Macro-evolution and macro-evolution do not contradict theism in any way, even though they do contradict some specific forms of religious theism. In either case, non-theistic evolutionists tend to describe mere survival as if it is some grand expression of human accomplishment, something to be celebrated. There remains nothing existentially special about the survival of humanity for its own sake. One form of reductionism treats all human endeavors as if they all reduce down to the pursuit of survival itself first and foremost, with all activities being important or trivial based upon how they further or hinder this goal. Not only is this an unsound philosophy in its own right in that survival does not encompass all of human nature and experience, but it is also primarily asserted in a non-theistic contexts.

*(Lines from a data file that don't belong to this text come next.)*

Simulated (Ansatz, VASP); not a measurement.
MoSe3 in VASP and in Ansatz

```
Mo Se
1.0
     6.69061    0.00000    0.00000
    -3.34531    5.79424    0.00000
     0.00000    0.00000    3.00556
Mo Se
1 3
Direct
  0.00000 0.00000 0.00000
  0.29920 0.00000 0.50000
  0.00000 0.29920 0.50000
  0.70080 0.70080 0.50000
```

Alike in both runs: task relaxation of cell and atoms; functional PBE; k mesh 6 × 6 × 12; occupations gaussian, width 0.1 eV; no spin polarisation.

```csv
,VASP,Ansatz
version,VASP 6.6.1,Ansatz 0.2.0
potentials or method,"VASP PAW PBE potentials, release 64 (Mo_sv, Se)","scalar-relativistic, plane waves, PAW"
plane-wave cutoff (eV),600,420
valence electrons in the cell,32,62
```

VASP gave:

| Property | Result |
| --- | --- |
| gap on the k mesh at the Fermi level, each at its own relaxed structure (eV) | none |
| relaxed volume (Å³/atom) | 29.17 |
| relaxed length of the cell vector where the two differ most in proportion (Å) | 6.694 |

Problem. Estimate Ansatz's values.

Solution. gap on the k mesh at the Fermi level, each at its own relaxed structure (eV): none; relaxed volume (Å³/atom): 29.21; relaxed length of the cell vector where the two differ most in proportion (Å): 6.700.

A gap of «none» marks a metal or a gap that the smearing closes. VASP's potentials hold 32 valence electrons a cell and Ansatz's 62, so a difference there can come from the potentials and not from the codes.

Survival itself is meaningless without a theistic grounding for objective meaning. Now, this does not mean that meaning exists regardless of the divine mind's nature and existence, but that it has nothing to do with human perceptions or preferences if it does exist. Even God's existence does not logically guarantee that meaning exists, but it is the only metaphysical anchor for values. In either case, survival for its own sake is one of the shallowest, most pointless things one could ever pursue. If no deity existed, there could be nothing "meaningful" about survival at all, and even the logically necessary existence of the uncaused cause only proves that objective meaning could exist beyond the fact that such a thing is logically possible in the first place.
Again, there is nothing inherently meaningful about the survival of any species, as only matters of truth and morality could make the existence of even humankind meaningful. Survival for its own sake is still a superficial concern at best. The aforementioned misrepresentation of basic evolutionary science (with history, phenomenological psychology, and linguistics being separate from science as it is) is irrelevant to existential matters in an ultimate sense because meaning pertains to metaphysics and values, not to scientific observations of physical objects and creatures. Any science-oriented framework of values, one that emphasizes survival as the ultimate purpose or meaning of life (and the two are very distinct [1]) is conceptually invalid and incomplete, and therefore shallow.
The struggle to survive in difficult circumstances might still certainly involve deep effort and emotion even if a person's worldview and priorities are shallow; I do not mean to say that there is or can be no depth behind survival alone. It simply remains true that there is nothing existentially significant about mere survival. So what if a creature gets to have a longer lifespan or reproduce? Why pursue life at all apart from an embrace of whatever aspects of objective reality one can discover? Any philosophy that elevates survival over truth--which evolutionary science does not do in and of itself--undermines itself due to relying on truth for its own significance in the first place!
Whether macro-evolution happened in the past, which is ultimately unknowable and therefore uncertain just like all other events between the coming into existence of the universe and the present moment, the survival of any species that has ever lived is not of automatic existential value. The continuation of the human race is only of significance if certain objective values exist from which it follows that human life has meaning (at least if lived in a specific way), and objective values cannot exist without a deity to serve as a metaphysical anchor for them. If survival matters in any way beyond an insignificant, subjective sense of appreciation shared only by some humans, it is only if a certain type of deity exists.